Nearly 100 people have died in one of the most destructive storms to hit the Philippines this year with dozens more feared missing in a mudslide-hit mountainside village, officials say.
Residents walk beside remains of damaged homes at Maguindanao's Datu Odin Sinsuat town, southern Philippines on Sunday Oct. 30, 2022. Victims of a huge mudslide set off by Tropical Storm Nalgae in a coastal Philippine village that had once been devastated by a killer tsunami mistakenly thought a tidal wave was coming and ran to higher ground toward a mountain and were buried alive, an official said Sunday.
The government’s main disaster-response agency also reported 69 people were injured in the onslaught and at least 63 others remain missing. The catastrophe in Kusiong, populated mostly by the Teduray ethnic minority group, was particularly tragic because its more than 2,000 villagers have carried out disaster-preparedness drills every year for decades to brace for a tsunami because of a deadly history. But they were not as prepared for the dangers that could come from Mount Minandar, where their village lies at the foothills, Sinarimbo said.
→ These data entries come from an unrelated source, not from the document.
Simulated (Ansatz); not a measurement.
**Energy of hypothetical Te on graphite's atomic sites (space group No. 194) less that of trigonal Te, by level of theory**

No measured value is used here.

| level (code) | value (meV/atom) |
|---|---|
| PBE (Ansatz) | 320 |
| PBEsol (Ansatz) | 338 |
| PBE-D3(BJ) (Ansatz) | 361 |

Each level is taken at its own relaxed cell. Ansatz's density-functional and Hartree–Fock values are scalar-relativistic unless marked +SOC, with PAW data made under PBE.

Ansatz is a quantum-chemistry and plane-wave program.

In August 1976, an 8.1-magnitude earthquake and a tsunami in the Moro Gulf that struck around midnight left thousands of people dead and devastated coastal provinces in one of the deadliest natural disasters in Philippine history. The stormy weather in a large swath of the country hindered transportation as millions of Filipinos planned to travel over a long weekend for visits to relatives’ tombs and for family reunions on All Saints’ Day in the largely Roman Catholic nation.